Stamp duty is applicable to all kinds of corporate loans, including term loans, working capital loans and overdrafts. Loans taken by individuals, including car loans and personal loans, also attract this duty.
If the state government did dilute its stance, many companies might look for credit outside Maharashtra, senior bankers pointed out. Individual borrowers, however, may not be able to take this route.
The state government has amended the Bombay Stamp Act, 1958, providing for stamp duty of Rs 2.50 per Rs 1,000 on all loan agreements.
Stamp duty is a type of tax paid for a transaction performed by way of a document or instrument under the provisions of state stamps Act and the Indian Stamp Act, 1899.
Maharashtra accounts for nearly 30 per cent of all loans disbursed in the country. The total credit offtake across the country is expected to be around Rs 3,00,000 crore (Rs 3,000 billion) in 2005-06.

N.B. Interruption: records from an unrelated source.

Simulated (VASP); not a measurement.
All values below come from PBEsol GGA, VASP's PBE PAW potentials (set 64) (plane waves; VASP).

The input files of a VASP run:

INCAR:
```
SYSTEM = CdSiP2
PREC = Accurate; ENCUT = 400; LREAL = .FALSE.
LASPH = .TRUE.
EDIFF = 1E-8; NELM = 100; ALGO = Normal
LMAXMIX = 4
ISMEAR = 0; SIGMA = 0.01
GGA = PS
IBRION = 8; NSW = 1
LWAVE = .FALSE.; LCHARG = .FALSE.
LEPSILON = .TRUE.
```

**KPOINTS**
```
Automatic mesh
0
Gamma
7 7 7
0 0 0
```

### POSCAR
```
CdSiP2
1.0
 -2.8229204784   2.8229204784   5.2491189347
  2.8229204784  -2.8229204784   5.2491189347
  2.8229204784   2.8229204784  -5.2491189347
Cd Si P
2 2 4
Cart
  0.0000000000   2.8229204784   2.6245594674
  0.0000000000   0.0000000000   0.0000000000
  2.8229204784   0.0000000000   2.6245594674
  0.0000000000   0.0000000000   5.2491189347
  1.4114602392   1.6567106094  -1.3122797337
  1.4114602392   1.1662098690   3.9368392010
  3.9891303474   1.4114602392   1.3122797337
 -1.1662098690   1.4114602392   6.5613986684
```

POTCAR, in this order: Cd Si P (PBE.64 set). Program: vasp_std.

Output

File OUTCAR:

This move is expected to bring in additional revenue of around Rs 225 crore (Rs 2.25 billion) to the state's coffers. The state government's annual revenue collection from stamp duty and registration fees is to the tune of Rs 2,900 crore (Rs 29 billion) .
The Indian Banks' Association (IBA) and the Bombay Chamber of Commerce and Industry have made representations to the state government, opposing the new levy. While the chamber of commerce has asked for its complete withdrawal, the IBA wants stamp duty scaled down.
Banks have not yet started levying this duty and are awaiting clarification from the state government.
The state government has communicated to IBA that the new provision is applicable to all loan agreements. But the IBA has written to the state government asking it "to make stamp duty more reasonable as 0.25 per cent is an exorbitant price to be paid." It has cautioned that the duty may compel corporates to seek credit from outside the state. Large and medium industries account for nearly 32 per cent of the total bank credit.
In its petition to State Finance Minister Jayant Patil, the Bombay Chamber of Commerce and Industry said, "For a single loan as per banking procedures, borrowers are required to enter into different types of agreements against the facilities granted. Thus, banks are taking different securities as hypothecation of goods, hypothecation of plants and machinery and mortgage by deposits of title deeds and personal guarantees of borrowers. The effect of the amended provisions of the Stamp Act is that, for an identical amount of loan, there are four or more different ad valorem stamp duties to be paid by the borrower."
IBA officials told Business Standard, "This is a legislative process and we are awaiting a word from the state government." The impugned amendment to the Stamp Act said stamp duty would be applicable to "creation of any obligation, right or interest and having monetary value, but not covered under any other article."
Mortgage loans would continue to attract a 0.50 per cent stamp duty for loans above Rs 10 lakh (Rs 1 million) and 0.25 per cent for loans up to Rs 10 lakh, bankers said.